It might not have quite been the career he hoped for when he first broke into the team at Watford, but Lee is philosophical.

“I’m not necessarily bio-mechanically built for football. I’ve had issues since I was 12 years old that I’ve had to fight against. I’ve had problems with my groin pretty much my whole career, my knee I had an operation on in my early twenties, ruptured my bicep, reconstructed shoulders. It was always a bit of a fight just to stay fit, let alone actually progress and improve.”

With that disadvantage, he considers himself very fortunate to have had the career he did. In a game with long odds on the chance of making it as a pro, and longer odds on staying there and making it to the top, Lee certainly placed.

“I look back at certain key moments – even on my debut, one slipped through my hands, hit the bar and went over. Had that gone in, that might’ve been my one and only game,” he says, “and at the same time, I look back sometimes and I when I was 22, 23, and playing at the top of the Championship, getting interest from all sorts of Premier League clubs, you do sometimes wonder what-if.”

As it turned out, Lee did make it to the Premier League, but his time there was short. Ten appearances for Watford in the 2006/07 season, including holding Manchester City to a nil-nil draw at the Etihad. That same season, Lee was in goal as Watford went out in the FA Cup semi-final to Manchester United; his side competing admirably for an hour, before a Rooney goal put the result beyond doubt. It finished 4-1.

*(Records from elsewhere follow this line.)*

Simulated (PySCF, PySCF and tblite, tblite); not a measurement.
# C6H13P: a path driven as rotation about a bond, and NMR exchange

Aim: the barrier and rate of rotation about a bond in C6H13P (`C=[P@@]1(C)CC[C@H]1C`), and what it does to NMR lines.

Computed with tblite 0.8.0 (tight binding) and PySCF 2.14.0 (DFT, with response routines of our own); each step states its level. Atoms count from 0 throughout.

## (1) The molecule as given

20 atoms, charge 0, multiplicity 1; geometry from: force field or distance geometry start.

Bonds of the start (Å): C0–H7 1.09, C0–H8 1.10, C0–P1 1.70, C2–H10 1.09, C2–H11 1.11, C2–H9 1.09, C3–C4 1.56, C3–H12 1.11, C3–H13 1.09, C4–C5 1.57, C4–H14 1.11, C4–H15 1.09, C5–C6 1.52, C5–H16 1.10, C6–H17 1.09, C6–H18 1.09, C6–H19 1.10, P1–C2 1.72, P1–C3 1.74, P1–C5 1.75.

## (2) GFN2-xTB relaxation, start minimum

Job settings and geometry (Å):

Cup competitions were where Lee made his name. Penalty shootouts, specifically. He counts eighteen penalty saves across his career, and only one penalty shootout loss. In December 2010, in the JP Trophy, he saved three in a row during a shootout against Charlton, following on from a shootout win against Everton three months earlier – a night he considers a turning point.

“I was having a really tough time at Brentford, and that night alone really won over a lot of fans and gave me a second chance, it was probably the best I’ve ever played. That’ll always stay in the memory.”

He went on to win Brentford’s player of the season award that year – before chronicling his memories of the season in a book, Graduation: Life Lessons from a Professional Footballer. A second book, a letter from an ex-pro to a young footballer, is in the works.

Nuturing young talent is something Lee takes a keen involvement in, mentoring and coaching young goalkeepers, but he feels support for young ‘keepers on the mental rigours of the position is lacking, and the mind is too often missed from training and development.

“The majority of training is drills, and for a goalkeeper, the mind is arguably the most important thing. You find a lot of goalkeepers are much of a muchness. Sure, some will have better spring, or more power, or quicker feet or better hands, but the difference between goalkeepers in the Premier League and the Conference isn’t huge. There’ll be slight differences, but a lot of the time it’s consistency.

“I think the reason I got involved in the mentoring – and I’ve got a lot of young goalkeepers I work with – was there were a few times I shot myself in the foot. Psychologically, I beat myself up at times where I made mistakes and I didn’t know how to deal with it. That’s probably the biggest aspect of it for a goalkeeper, if you can get that nailed on, you’ve got a calm temperament and you can get over mistakes quickly, you’ve got a great chance. If you can’t do that, then it’s always going to be a struggle.”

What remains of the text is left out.